Located 120 km from London, Salisbury camp could accommodate 5000 soldiers.

While most soldiers left their country seeking adventure, this is not what they would find.

In September 1916, the men left the repaired camp, crossed the English Channel (La Manche) and entered to the sad camp at Etaples, France, in a very bad weather.

This weather transformed the battlefield into huge muddy cratters.


When they left the camp of Etaples, the soldiers knew little of the fact that they were going to one of the bloodiest fronts of the war. That was when Henry James Nicholas and other young soldiers would experience their baptism of fire. They, along with so many other anonymous 2nd class soldiers.

Henry James Nicholas, from the outset, bathed in this mess where the foot can no longer distinguish hard ground from the bodies of dead soldiers.

Henry was known as a "digger", a sodier that dug trenches. This is the equivalent of "hairy" in French. The "diggers" moves tons of earth to dig the trenches needed for minimum protection in this terrible conflict.

On May 21 he was promoted to lance-sergeant, then Sergeant less than a month later.

He spent 25 months on the front.









The area of the castle of Polderheak is synonymous with the horror of the First World War.

The assault on the tiny Belgian village cost the lives of thousands of New-Zealand soldiers. Its impact has had repercussions far beyond the battlefield, leaving deep scars in many communities in New Zealand and in many families.


Here is what it says on the plaque erected by the grateful community of Zonnebeke, in September 2008 to honor Sergeant Henry James Nicholas VC MM.

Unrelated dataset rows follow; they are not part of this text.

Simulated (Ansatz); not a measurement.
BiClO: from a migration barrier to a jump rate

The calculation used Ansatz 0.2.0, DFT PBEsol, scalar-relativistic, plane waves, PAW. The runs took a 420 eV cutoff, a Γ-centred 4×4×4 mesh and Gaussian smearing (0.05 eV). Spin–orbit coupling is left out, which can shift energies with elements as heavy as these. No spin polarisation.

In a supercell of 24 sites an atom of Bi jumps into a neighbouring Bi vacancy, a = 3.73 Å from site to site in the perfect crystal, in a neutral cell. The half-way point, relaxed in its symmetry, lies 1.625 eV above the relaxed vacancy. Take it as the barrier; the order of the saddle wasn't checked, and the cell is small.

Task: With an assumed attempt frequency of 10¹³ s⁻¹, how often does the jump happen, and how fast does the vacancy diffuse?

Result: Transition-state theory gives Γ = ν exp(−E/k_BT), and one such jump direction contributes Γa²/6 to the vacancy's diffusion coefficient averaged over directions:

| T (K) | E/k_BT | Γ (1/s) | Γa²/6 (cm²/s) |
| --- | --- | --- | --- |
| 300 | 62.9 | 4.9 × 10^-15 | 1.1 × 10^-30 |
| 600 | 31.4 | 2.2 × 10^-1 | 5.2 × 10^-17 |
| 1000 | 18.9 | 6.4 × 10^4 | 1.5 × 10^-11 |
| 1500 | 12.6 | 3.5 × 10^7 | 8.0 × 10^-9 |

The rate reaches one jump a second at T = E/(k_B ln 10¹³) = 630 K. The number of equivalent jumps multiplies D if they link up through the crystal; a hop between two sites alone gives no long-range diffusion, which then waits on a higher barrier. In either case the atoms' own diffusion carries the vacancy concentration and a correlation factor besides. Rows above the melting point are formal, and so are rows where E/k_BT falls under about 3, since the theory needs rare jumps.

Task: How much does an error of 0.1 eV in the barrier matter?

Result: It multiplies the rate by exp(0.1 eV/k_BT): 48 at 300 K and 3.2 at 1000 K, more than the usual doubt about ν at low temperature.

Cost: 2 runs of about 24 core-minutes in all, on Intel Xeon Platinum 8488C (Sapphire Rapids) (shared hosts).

On 3 December 1917, at Polderhoek in Belgium, for most conspicious bravery and devotion to duty in attack, Henry Nicholas, who was one of a Lewis gun section, had orders to form a defensive flank to the right of the advance. This was subsequentty checked by heavy machine-gun and rifle fire from an enemy strong point.

Whereupon, followed by the remainder of his section at an interval of about twenty-five yards, Private NICHOLAS rushed forward alone, shot the officer in command of the strong point, and overcame the remainder of the garrison of sixteen by means of bombs and bayonet, capturing four wounded prisoners and a machine gun.

He captured this strong point practically single-handed, and thereby saved many casualties.

Subsequently, when the advance had reached it's limit, Henry Nicholas began collecting ennemy ammunition under heavy machine-gun and rifle fire.

His exceptional valour and coolness throughout the operations afforded an inspiring example to all.

These acts of bravery earned him receiving the Victoria Cross.

The Victoria Cross (VC) is the highest military decoration awarded for bravery against the enemy, for members of the armed forces of various Commonwealth countries.

It supersedes all other orders, decorations and medals. It can be attributed to a person of any rank in any service and civilians under military command.

In the UK, it is awarded by the Sovereign of England, and the inauguration takes place at Buckingham Palace in London.


In October 1918, the men of 1st Battalion of Canterbury were dedicated to dislodge the enemy machine guns and snipers in the area of Beaudignies. Although dangerous, these missions were met successfully.

On the night of October 23, 1918, Henry heard the sound of boots from german troops. Now accustomed to the theatre of war, he calls out to challenge the enemy.

The German officer pulls out his gun and shoots without seeing his opponent. Then the New Zealanders retaliated killing almost all the German soldiers. In the New Zealand side, only one man was hit, the bullet from a German officer struck Henry James Nicholas in the head killing him instantly.

The section were stunned. They had just lost the Sergeant they were so proud of.

The armistice was signed November 11, 1918, 19 days after the death of Henry James Nicholas. He was not to participate in the liberation of Le Quesnoy.

He had come to join in a great adventure, but like many other young New Zealanders, he was not to the land of his birth after this terrible conflict.


Henry was buried in the French cemetery at Beaudignies. However, as the battalion wanted to show him more respect, his body was then buried with military honors at the cemetery of Vertigneul in northern France alongside other New Zealand fallen soldiers.

Beaudignies cimetery          
  Vertigneul's cimetery  




On March 7, 2007, New Zealand inaugurated a statue in memory of Henry James Nicholas.

Made in Bronze it stands 2, 40 m. High and can be found in Hagley Park in Christchurch, near the neighborhood where he lived.




      He is represented, fists clenched, to recall that he was a boxer.      
These two plates are on the base of the statue.

Henry James Nicholas died at age 27.

More than 18,000 New Zealand soldiers were killed during the First World War.